Sparing nary a glance at the gore and mayhem in the median, I whipped my wee little car back to the shoulder and skipped (a *bump*…*grind* badadadadabump…NO…get that montage out of your head) over to Clay (OMG, it’s CLAY!!!!), glancing around frantically, and note…NO JEROME!!! HEE….I get to be the bodyguard. This is good. 

Hey, mister, do you need a ride?
*sunny smile from Clay* I’m just sitting here waiting for AAA, I already called em, but I DO have a meeting I need to get to….
Well, I’d certainly be happy to give you a ride…(*understatement of the year*)
Okay, thanks for your help, but I’ve got a lot of stuff in here I need for my meeting…let’s see, you got kind of a small car there…and are you gonna leave those tops down??? Kinda distracting…ah’m just saying….
Well, let’s start cramming all your stuff in my vehicle, and we’ll see see what all we can fit in….

NEXT UP…..

from Jill
[email] [homepage]
10:36 pm - Sunday,January 30, 2005 


“Okay, Clay, let’s just pop your trunk and see what you’ve got...*under breath ‘we’ll get to popping your trunks later...’”* 

He pressed the button on his keychain and the trunk pop opened, revealing several cardboard boxes filled to the brim with papers, CDs, snack foods, and his laptop. I helped him move the boxes from his car to mine, as I strained to read his printing on the CD cases. Could these be demo recordings? I nearly gasp aloud as I recognize several screen names on stacks of printouts from Internet message boards. I didn’t really know where to look, as I’ve got Clay Aiken standing just inches from me on one side, and his *stuff* on the other. I’m about to unload a crumpled McDonalds bag from his car, when I realize he’s been giving me directions to the meeting, but stops to laugh and tell me that I “don’t really need to bring that, you probably think I'm a slob, but you know, the last time I stopped to put something in a McDonalds garbage can, I found the pictures on the internet the very next day. I just keep forgetting to put that bag in the garbage at home.” 

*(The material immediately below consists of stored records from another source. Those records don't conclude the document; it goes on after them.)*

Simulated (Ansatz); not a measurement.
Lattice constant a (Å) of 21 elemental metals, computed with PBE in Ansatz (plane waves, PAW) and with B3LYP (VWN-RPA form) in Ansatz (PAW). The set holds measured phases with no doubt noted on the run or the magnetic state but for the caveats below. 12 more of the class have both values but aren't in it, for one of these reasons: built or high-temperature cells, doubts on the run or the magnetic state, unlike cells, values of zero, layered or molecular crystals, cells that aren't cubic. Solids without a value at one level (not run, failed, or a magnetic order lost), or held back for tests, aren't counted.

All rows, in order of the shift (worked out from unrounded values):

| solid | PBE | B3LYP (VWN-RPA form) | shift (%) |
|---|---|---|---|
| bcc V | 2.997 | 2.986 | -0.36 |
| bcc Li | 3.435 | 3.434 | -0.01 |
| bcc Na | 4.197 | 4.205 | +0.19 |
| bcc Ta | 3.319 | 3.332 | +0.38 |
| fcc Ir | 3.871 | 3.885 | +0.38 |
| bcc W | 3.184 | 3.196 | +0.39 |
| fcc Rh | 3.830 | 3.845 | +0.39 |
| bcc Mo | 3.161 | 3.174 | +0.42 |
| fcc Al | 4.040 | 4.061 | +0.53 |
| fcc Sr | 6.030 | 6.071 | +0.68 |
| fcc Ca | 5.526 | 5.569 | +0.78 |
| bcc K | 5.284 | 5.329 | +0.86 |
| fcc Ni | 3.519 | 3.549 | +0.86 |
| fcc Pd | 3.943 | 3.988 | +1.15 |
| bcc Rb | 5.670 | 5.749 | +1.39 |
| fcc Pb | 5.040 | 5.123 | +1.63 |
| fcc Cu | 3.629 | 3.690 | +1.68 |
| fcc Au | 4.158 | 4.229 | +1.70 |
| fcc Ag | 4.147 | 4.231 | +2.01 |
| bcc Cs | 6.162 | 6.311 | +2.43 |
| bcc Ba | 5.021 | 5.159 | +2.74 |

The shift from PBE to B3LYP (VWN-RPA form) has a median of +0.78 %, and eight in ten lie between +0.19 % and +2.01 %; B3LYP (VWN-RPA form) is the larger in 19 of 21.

Oh my frickin god. It’s really Clay Aiken and he’s really getting into the passenger seat of my car. Call it an impulse or call it destiny, but before I closed my trunk, the next words out of my mouth were, “Clay, don’t you think you should empty your pockets as well? They’re looking pretty, um, ‘full,’ and I want you to be comfortable for the ride…” 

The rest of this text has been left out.